If the city would help developers make loft apartments by creating more off-street parking and giving tax credits for renovation (Alabama already has ridiculously low property taxes) I think there are people who would move into the downtown area.
Actually, it kind of is true. And kind of isn’t. It’s mainly because in the USA we have developed a model where even cities are sprawled. I’ve been working in a town in Germany that is about 40,000 people. I can walk anywhere in the city. People still drive, but they also ride their bikes, take the bus, and it’s relatively simple to get into the neighboring big city, where people also walk and mostly take public transportation to get around. Work places tend to be congregated into clusters where people can use public transport, walk or carpool into work.
But in the United States, that same 40,000 person city, like the city where my parents live, is spread over miles and miles of space. You can ride your bike, although you’re risking your life a bit, since there are no bike paths or even sidewalks in a lot of the area. It is virtually impossible to take public transport into one of the nearby large cities, and very annoying and somewhat impractical to take public transport into one of the other large, nearby cities. Work places are spread willy-nilly and most people drive past one another to work places that are often on the other end of town, or many towns away.
What I found most interesting, when I compared these two places, the German one actually has a lower population density, it’s just the way that it’s laid out. A very large portion of the population is clustered right in the center, then there are fields and such around the edges. In my folks town it’s random, haphazard, with mostly unplanned growth and acquisition of outlying areas by incorporation.

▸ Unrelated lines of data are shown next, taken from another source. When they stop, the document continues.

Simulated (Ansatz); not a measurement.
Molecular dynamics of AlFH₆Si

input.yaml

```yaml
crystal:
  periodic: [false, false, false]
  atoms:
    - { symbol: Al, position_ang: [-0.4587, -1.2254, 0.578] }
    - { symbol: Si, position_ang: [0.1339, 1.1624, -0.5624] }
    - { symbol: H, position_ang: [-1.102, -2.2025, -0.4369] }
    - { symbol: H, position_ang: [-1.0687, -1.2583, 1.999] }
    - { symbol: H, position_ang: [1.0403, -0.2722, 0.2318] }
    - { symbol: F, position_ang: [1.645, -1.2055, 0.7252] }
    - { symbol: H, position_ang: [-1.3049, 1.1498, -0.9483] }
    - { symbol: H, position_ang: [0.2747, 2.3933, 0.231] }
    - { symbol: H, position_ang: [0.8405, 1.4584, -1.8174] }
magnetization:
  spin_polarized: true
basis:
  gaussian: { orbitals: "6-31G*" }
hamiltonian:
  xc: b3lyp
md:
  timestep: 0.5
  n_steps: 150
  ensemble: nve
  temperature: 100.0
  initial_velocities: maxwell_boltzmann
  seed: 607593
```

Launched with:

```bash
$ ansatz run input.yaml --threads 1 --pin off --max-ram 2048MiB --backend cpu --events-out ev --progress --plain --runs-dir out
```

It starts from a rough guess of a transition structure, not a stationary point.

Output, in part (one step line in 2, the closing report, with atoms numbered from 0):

Now, to be fair, the town in German is really old, going back at least 800 years, while the town in Florida is just over 100 years old. The town in Germany has a high percentage of their business in the city center, an area of about 6 blocks in any direction, with people living above and around many of the businesses. There is an old city wall which still rings half of the area. There are designated pathways and very few single family houses with large yards. People flood into the town center on Wednesdays and Saturdays, when local markets with fresh produce are set up, or to buy their bread, meats, and other items.
Now, there are definitely some downsides to the German model; I don’t want to claim it’s Utopian. But it is possible to have dense population clusters that eliminate sprawl and encourage less driving, even make it possible to do many things on foot.
I work in Finance for a supermarket company. A big part of my job is evaluating new sites for our stores. It is almost always much more expensive to put our stores onto existing sites in built up areas, than to build in new sites in the suburbs. Like 20-30% more expensive. The city governments have a totally different approach to development than the suburban ones do. They may pay lip service to having a supermarket open in the city to serve an underserved population, but once you go to build there, everyone has their hand out. We spend millions of dollars on stuff that has nothing to do with building or operating the store. If you don’t use a general contractor who is “in” with the local authorities, you can forget about getting the permits and inspections. Plus everyone has “suggestions” about who you should hire for everything, both during the construction phase and after the store opened.
As an example we abandoned a site in a major east coast city, when we found that as the price for building the store, the city wanted us to renovate a decrepit adjoining park, pay to upgrade parts of the water and sewer system, and pay for roadwork to widen the road so that the traffic going into and out of our store wouldn’t impact traffic on the street. And this was to go into a site where another supermarket had been a few years earlier. Wonder why they left in the first place?
In the suburbs the county governments are actively courting us to build more stores. All the infrastructure is provided, and you might even get a tax holiday for a few years.
You are never going to get rid of suburban sprawl simply because most people like having a house and a yard. And if they can afford it, whose to say they can’t live there?
That said, many cities could do a better of managing their existing infrastructure so it doesn’t turn into abandoned “greyfield” space.
Flint, MIis actually demolishing large swaths of city that are no longer sustainable and Detroit is basically allowing nature to retake many parts of that city.
The city of Hoboken, NJ has about the same population but it is compacted into about one square mile. There are no houses. It’s all multi family walk-ups and luxury appartment towers. There is a major rail hub and bus, subway (PATH) and ferry service to Manhattan, Newark, Jersey City and the surrounding area.
The first step to getting sprawl under control is simple (not easy, but simple): Political consolidation of the suburbs with the cities. Suburbanites should not be allowed to lived next door to a city and enjoy all the advantages of that while being beyond the reach of city taxing authorities. If annexed, they also have a vote in the city government. And a consolidated metro government can plan future growth – and mass-transit systems – more effectively.